With my heart now in my throat, I still managed to utter a few words:
‘Oh wow…it’s…it’s really nice to meet you.’
We shook hands. His grip was tender, his hand warm.
‘It is…very nice…to meet you too,’ he replied.
‘I’m a big fan of yours,’ I proceeded, my star-struck mind regaining focus, ‘I really love your work.’
‘That’s good…I can see you are…very present.’
To this I didn’t really know what to say. I shifted on my feet and paused for a moment, before telling him how I’d waved to him at the traffic lights no more than a month ago. He vaguely recalled the incident, chuckling and saying, ‘Yes…a lot of people…wave to me.’
As the conversation continued, I told him I was inspired by his series of books, and that I too had aspirations of becoming a kind of “spiritual” author. He inquired about my accent and I explained how I was from Melbourne, but was doing an exchange course over here in Vancouver. I mentioned my passion for eastern philosophy and my love for the Taoist and Zen traditions. In fact, rather unknowingly, I seemed to tell him almost everything about myself. Each time I dished out a new detail, he would bend his head in a prolonged nod of approval, and smile his small, bashful smile. His wide, blue eyes twinkled and he appeared completely absorbed in everything I had to say, as if nothing else could distract him from this moment; as if everything outside of our conversation was insignificant.
Eventually, I realised that in my nervousness I was rabbiting on, and so, quickly changed the direction of conversation.

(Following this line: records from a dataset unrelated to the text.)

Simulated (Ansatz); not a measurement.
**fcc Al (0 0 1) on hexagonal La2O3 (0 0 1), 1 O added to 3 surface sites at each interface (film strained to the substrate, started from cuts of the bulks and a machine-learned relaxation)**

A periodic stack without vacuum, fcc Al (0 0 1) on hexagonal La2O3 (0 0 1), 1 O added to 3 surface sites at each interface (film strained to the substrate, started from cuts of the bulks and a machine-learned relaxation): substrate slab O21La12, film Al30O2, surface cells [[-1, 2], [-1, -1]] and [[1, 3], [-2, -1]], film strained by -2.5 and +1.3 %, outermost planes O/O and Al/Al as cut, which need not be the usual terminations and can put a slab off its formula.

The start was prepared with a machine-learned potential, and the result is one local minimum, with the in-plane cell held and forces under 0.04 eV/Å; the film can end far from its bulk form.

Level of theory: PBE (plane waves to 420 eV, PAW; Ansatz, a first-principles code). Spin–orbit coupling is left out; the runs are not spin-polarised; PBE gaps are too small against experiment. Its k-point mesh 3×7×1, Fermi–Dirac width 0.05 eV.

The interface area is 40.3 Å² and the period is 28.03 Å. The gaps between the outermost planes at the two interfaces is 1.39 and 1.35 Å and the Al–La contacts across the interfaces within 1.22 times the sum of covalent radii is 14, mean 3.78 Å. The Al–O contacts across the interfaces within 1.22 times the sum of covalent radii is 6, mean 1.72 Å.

‘Do you walk along here often?’ I asked.
‘Yes…I do. My home is…very close by…just over there,’ he pointed over my shoulder into the distance.
‘Oh, you’re really close by. Isn’t this forest just incredible? I’ve been walking this trail every day, it’s so beautiful.’
‘Yes…I walk through the forest…every day as well. The nature here is…quite spectacular.’
We both fell silent.
‘Anyway, I guess I better get going. I’m really glad I got to meet you,’ I said, ‘it’s strange that I bumped into you again after seeing you not so long ago.’
‘Well…the Universe is…always working in synchronicity,’ he responded.
‘It seems it is,’ I replied, ‘maybe I’ll see you along here sometime again?’
‘Yes…maybe...very nice meeting you. Good luck…with your studies.’
He turned around and walked away. I did the same, caught, not in shock anymore, but in a mixture of amazement and amusement.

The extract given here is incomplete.